A rich, thick okra sauce cooked with beef, dried fish, and tomatoes, seasoned with traditional Chadian spices. This viscous, deeply flavored sauce is poured over boule and eaten communally from a shared bowl.
Ingredients
500g beef, cubed
300g fresh okra, finely sliced
3 tbsp dried fish, ground
3 large tomatoes, chopped
2 onions, diced
4 tbsp groundnut oil
1 liter water
2 cloves garlic, minced
1 tsp salt
1 bouillon cube
1 small hot pepper
Instructions
1Heat groundnut oil in a heavy pot over high heat. Brown beef cubes on all sides, working in batches to ensure proper searing, about eight minutes total.
2Add diced onions and garlic to the pot. Saute until softened and beginning to color, roughly five minutes.
3Add chopped tomatoes and cook until they collapse into a thick paste, stirring often for about ten minutes.
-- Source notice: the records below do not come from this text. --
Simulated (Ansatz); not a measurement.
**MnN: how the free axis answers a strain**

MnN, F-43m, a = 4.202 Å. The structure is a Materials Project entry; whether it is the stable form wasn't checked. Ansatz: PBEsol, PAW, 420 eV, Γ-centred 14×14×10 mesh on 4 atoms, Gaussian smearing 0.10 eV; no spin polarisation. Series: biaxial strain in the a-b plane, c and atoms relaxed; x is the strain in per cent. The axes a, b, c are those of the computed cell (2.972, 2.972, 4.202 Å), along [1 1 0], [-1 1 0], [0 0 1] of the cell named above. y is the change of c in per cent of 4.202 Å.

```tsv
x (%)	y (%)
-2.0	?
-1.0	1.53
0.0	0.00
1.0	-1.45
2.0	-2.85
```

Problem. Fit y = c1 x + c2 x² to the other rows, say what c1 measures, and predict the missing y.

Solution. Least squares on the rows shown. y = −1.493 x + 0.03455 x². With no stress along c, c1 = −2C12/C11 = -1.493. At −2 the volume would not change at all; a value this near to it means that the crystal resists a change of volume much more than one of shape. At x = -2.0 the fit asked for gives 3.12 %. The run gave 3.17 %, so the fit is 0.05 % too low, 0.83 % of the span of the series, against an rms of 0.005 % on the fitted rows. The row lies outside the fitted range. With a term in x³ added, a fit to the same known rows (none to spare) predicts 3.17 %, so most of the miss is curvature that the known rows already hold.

4Pour in water, add bouillon cube, hot pepper, and salt. Bring to a boil then reduce to a simmer. Cook for thirty minutes until beef is tender.
5Add finely sliced okra and ground dried fish. Stir well and simmer for fifteen minutes until the sauce becomes thick and mucilaginous.
6Remove hot pepper. Serve the sauce ladled generously over boule, with the communal eating style traditional in Chadian homes.
Did You Know?
In Chadian tradition, the person who prepares sauce gombo is judged by how well the sauce "draws" - the long, stretchy threads of okra are a sign of proper cooking technique.